The papers both resulted from consultations and were intended to be theological in nature and not tied to the political disputes in the Middle East, said Joe Small, director of the Office of Theology, Worship and Education of the Presbyterian Church (U.S.A.).
“Biblical realities should not be read into contemporary political realities,” Small told the council’s Discipleship Committee.
The impetus for the “Christians and Jews” paper came after a series of General Assembly decisions in 2004 “created a crisis in the relationship between the Jewish community and the PC(USA),” Small told the council’s Discipleship Committee.
That same assembly directed the denomination’s Office of Theology and Worship, the Office of Interfaith Relations, and the Office of Evangelism to “reexamine and strengthen the relationship between Christians and Jews and the implications of this relationship for our evangelism and new church development.”
Those consultations — a series of conversations between Presbyterians, Jewish rabbis, and other invited guests — resulted in the “Christians and Jews” paper, which Small said builds upon a 1997 paper called “A Theological Understanding of the Relationship Between Christians and Jews.”
The new paper considers four areas: a theological understanding of the relationship between Christians and Jews; the Biblical promise of land for the Jews; evangelism; and identity issues involving how Jews and Christians see themselves as communities of faith.
Relations between Christians and Jews are not simply an aspect of interfaith relations, Small told the committee, but are “of a different order,” foundational to the Christian faith. “It is an enduring relationship,” he said. “Jesus was a Jew. Peter was a Jew.”
And what’s in the New Testament “is not a situation where the church replaces Israel, Christians replace Jews” in covenant with God, Small said. “God has not abandoned Jews in favor of us. We are not a replacement for them. … God’s continuing faithfulness to the Jews is our promise of God’s faithfulness to us.”

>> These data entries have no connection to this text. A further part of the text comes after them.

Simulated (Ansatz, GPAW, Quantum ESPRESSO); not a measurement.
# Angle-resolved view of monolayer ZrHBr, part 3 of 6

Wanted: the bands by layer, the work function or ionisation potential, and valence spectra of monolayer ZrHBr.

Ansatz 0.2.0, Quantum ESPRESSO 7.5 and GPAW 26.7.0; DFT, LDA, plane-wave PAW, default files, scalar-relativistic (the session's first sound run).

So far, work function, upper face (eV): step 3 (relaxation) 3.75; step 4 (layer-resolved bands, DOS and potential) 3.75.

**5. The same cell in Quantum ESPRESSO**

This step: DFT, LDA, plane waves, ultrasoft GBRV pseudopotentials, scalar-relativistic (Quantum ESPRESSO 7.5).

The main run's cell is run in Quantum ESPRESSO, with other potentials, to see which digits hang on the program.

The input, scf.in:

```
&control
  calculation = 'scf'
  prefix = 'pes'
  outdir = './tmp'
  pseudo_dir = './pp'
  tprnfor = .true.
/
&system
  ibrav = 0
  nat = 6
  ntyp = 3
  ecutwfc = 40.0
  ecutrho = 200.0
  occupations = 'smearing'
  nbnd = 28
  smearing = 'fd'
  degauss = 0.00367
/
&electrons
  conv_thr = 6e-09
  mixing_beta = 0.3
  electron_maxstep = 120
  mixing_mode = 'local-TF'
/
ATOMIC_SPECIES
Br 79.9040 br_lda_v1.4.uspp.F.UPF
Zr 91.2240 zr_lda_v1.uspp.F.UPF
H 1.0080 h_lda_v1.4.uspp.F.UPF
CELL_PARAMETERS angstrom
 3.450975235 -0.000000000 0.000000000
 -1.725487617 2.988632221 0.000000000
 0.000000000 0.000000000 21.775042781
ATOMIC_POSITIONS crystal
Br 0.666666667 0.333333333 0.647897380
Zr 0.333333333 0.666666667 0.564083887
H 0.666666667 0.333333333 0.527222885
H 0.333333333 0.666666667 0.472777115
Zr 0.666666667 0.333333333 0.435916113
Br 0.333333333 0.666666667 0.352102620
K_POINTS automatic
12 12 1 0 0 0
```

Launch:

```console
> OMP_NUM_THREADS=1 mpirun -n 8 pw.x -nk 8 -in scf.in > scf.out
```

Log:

The paper on Christian-Muslim relations is the result of two referrals from the 2008 General Assembly. According to Charles Wiley, coordinator of the PC(USA)’s Office of Theology and Worship, it’s an attempt to talk with Christians and Muslims about three theological issues: God’s revelation; the nature of God; and the name of God.
And the paper comes with a series of recommendations, including making material available for study and education and “encouraging Presbyterians to come to know and befriend their Muslim neighbors.”
The council passed both papers without real tumult, but not everyone sees the papers as without political implications.
Rafaat Zaki, with the national Middle Eastern Presbyterian Caucus, complained to the committee that voices of Christians from the Middle East were not considered sufficiently as Christian-Muslim paper was drafted.
“We feel like we have been completely shut out,” Zaki told the committee. “We expect that to continue,” even though many Christians from the Middle East consider these matters crucial. “Second to the Lordship of Jesus Christ, this is probably the second most important issue to us.”
In response, the committee added language stating that a “fuller study” that it is suggesting be developed and presented to the General Assembly in 2014 “shall include broad consultation including representatives of the national Middle Eastern Presbyterian Caucus and partner churches in majority Muslim countries.”
And, speaking of the “Christians and Jews” paper, council member Roger Gench of Washington, D.C. said that “I do like this paper for many reasons,” and would vote to approve it. But “it verges into political issues that are relevant to our Palestinian brothers and sisters, our partner churches,” particularly in a section related to the Biblical promise of land for the Jews, Gench said.
He said another report going to the General Assembly — that of the General Assembly Middle East study group, due to be released March 5— likely will address directly issues involving Israeli and Palestinian claims to the land.